The children were instructed to write down their given phrase, and repeat it to themselves while working on the problems, particularly when they found the work challenging.
The rest of the children acted as the control group, and weren’t assigned an affirmation. A few days before completing the test, all the kids completed a survey on how they perceived their own and others’ abilities.
Compared with kids who didn’t do what is known as self-talking, those with low self-confidence who spoke about the effort they’d exert did better in the second half of the test.
The data led the researchers to conclude children who struggle with negative thoughts about their competence could boost their achievements in school by telling themselves they will put effort into a task.
However, the team pointed out the findings may not relate to children of other ages, and more research is needed to explore this.
The authors, who published their paper in the journal Child Development, said past studies have shown children who think negatively about their competence often underachieve in school. And as youngsters approach late childhood, more worry about their abilities in subjects including math.
Lead author Sander Thomaes, professor of psychology at Utrecht University, commented in a statement: “Parents and teachers are often advised to encourage children to repeat positive self-statements at stressful times, such as when they’re taking academic tests. But until now, we didn’t have a good idea of whether this helped children’s achievement.
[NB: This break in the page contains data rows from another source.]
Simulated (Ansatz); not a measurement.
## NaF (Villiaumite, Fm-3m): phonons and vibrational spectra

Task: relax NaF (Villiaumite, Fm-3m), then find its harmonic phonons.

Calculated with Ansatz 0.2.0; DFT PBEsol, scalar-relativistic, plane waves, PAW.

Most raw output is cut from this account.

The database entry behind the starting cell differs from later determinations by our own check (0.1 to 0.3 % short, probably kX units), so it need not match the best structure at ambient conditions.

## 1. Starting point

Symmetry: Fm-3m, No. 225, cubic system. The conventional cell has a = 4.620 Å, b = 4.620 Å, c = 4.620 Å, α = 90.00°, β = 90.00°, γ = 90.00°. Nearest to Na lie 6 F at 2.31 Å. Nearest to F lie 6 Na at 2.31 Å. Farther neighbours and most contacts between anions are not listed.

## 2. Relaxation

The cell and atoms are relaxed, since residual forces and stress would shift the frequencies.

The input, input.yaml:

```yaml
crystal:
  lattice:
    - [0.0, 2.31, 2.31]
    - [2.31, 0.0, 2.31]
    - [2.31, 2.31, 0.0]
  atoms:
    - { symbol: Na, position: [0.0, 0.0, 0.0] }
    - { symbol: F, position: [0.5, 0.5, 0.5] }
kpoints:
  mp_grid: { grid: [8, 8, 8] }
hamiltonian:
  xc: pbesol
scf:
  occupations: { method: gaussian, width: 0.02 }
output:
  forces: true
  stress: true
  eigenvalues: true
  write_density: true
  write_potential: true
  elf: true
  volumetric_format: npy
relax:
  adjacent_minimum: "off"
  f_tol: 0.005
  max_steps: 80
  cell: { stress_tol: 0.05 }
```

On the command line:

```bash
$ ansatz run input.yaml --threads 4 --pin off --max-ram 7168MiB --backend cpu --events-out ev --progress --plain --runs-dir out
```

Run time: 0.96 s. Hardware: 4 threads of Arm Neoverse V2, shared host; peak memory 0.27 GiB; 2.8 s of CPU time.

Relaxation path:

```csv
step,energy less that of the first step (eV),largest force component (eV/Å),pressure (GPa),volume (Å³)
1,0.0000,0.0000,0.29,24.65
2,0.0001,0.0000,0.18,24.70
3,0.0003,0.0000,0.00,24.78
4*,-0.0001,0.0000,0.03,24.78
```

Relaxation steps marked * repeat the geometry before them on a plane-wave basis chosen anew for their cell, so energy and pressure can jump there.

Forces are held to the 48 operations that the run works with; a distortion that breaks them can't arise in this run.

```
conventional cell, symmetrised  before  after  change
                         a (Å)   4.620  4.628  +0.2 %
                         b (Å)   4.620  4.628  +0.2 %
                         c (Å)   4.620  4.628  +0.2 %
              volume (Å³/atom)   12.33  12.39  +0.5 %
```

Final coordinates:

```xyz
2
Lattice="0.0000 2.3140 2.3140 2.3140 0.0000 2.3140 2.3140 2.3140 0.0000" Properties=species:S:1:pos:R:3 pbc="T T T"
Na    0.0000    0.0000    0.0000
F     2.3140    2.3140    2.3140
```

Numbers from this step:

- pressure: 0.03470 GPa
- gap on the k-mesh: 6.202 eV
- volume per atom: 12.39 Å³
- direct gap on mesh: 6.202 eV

“We discovered that children with low self-confidence can improve their performance through self-talk focused on effort, a self-regulation strategy that children can do by themselves every day,” he said.
Co-author Eddie Brummelman, assistant professor of child development at the University of Amsterdam, commented in a statement: “Our study found that the math performance of children with low self-confidence benefits when they tell themselves that they will make an effort.
“We did not find the same result among children with low self-confidence who spoke to themselves about ability. Self-talk about effort is the key.”